The first involves clearing the debris, replacing the broken glass and patching the walls, and cleaning up whatever has remained of the décor. An exhaustive search is made for vintage originals of the missing furniture, some of which must also be restored.

The second proposal defines a radically different course -- first of all, by razing the place to the ground. A team of architects would study the blueprints and take them as a springboard: they would design as exact a duplicate of the original as possible but use the best materials and the most suitable engineering currently available. The furnishings and décor would likewise be exact replicas, produced by contemporary means. Comparing the finished product with photographs taken 100 years earlier, no one would notice anything amiss.

So now the question this thought experiment poses: Which of reconstituted buildings is the more authentic of the two? A reasonable response here would be that neither is -- that authenticity is absolute, not relative. (Prior to restoration, the building was authentic: an eyesore, yet purely itself.)

But a less stringent concept of authenticity prevails in common speech. The tourist in search of “authentic Cajun cooking” will be happiest if the meal is made with traditional ingredients and recipes by a cook born and raised on the bayou. The same dishes will seem less authentic upon discovering that it was prepared by a Norwegian making use of such spices as are at hand, and still less if it turns out that the recipes were found online.

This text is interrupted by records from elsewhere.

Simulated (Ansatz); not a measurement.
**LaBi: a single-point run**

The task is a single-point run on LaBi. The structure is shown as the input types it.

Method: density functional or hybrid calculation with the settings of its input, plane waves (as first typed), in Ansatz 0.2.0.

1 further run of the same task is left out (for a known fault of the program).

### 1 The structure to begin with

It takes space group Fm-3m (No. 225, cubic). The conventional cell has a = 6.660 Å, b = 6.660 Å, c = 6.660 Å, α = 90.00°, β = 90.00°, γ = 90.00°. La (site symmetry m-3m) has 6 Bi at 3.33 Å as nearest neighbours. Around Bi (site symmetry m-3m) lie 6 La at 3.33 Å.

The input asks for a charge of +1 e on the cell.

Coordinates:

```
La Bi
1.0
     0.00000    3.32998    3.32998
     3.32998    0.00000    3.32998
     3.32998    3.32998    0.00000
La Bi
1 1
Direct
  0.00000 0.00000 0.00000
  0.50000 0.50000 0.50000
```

Asked to judge our two hypothetical buildings, a Westerner is likely to identify the first one as being the more authentic -- and on grounds not too dissimilar to our tourist’s expectations regarding jambalaya. It incorporates as much of the original structure and materials as possible; the antique furnishings were produced during the same period as the ones they replace. By contrast, no effort at preservation goes into the second option; all traces of the original are obliterated and a simulacrum erected in its place. The reproduction may be perfect, but the very concept seems to preclude it being called “authentic.”

Except, perhaps, to the public Maria Francesca Piazzoni writes about in The Real Fake: Authenticity and the Production of Space (Fordham University Press). In the case of Thames Town -- a Shanghai suburb built to imitate the look and feel of a British village, combining the elements of a real estate investment opportunity and a popular tourist destination -- Piazzoni finds the transplanted spirit of the original assuming an intriguing and puzzling form.

Drawing on her background as an architectural preservationist and on her fieldwork in China as an ethnographer of urban design, Piazzoni underscores a fundamental cultural difference manifested in the use of two Mandarin words for “copy” signifying “a lower and a higher quality of replication.” While “a copy is initially considered less valuable than its initial model,” it is possible for “the replica [to] captur[e] the essence of the original” and transform the copy into “a perfect substitute for the original.” The “life force … initially possessed by the [original] source” is absorbed by the superlative variety of copy -- leaving the prototype, I take it, no worse for wear.

Western cultures have gone through waves of chinoiserie -- a taste for styles and images from a place that exercised its fascination from a great distance. Now the tide has shifted. The ambience of Downton Abbey and the Harry Potter movies have grown appealing to Chinese consumers. Thames Town is a custom-designed expression of what might be called angloiserie.

In July 2013 and September 2014, Piazzoni conducted street observations of the town’s various quarters and, with a translator, conducted in-depth interviews with local residents, construction workers, security guards and tourists. The latter group consists largely of engaged couples there to have their photographs taken in wedding clothes, as gifts to give their families once they tie the knot. (The pictures must be very popular: a whole sector of the local economy exists to meet the demand.)

The author presents Thames Town as a careful and deliberate exercise in thematized urban development, with an infrastructure for utilities laid out first and the landscape then crafted to mimic the feel of a rustic town that had taken shape, without planning, over the centuries. Any resemblance to the carefully engineered nostalgia of Walt Disney’s theme parks is quite deliberate. But the space is also designed to appeal to the most upwardly mobile segments of China’s middle class. Its estates and gated communities contain luxuriously appointed country houses, so very British that residents sometimes find the need to carve out a more familiar and comfortable niche for cooking and everyday life.

Residents complain about the noisy and annoying tourists. Migrant laborers live in work camps just outside town, or risk squatting in unoccupied buildings, of which now there are quite a few. Many people who bought them did so as investments rather than to live there. Parts of it are a ghost town.

Cultural appropriation and conspicuous consumption are alive and well, it seems, in the authoritarian capitalist dynamo called the People’s Republic of China. Or they were, anyway, between 2006 and 2012, when real estate values in Thames Town tripled. The scene as of Piazzoni’s fieldwork a few years ago was one of pronounced class tensions amid what sounds like incipient decay. She calls it “at once an enormous success and an evident failure.” The residents and tourists she interviews seem to think of the place as authentic, or at least close enough to the image of the original they have in their heads. The Real Fake leaves you with the sense that the resemblance goes deeper than surface appearances. It may embody more of Western reality -- more of the strains on tradition and the unevenness of progress -- than the designers anticipated.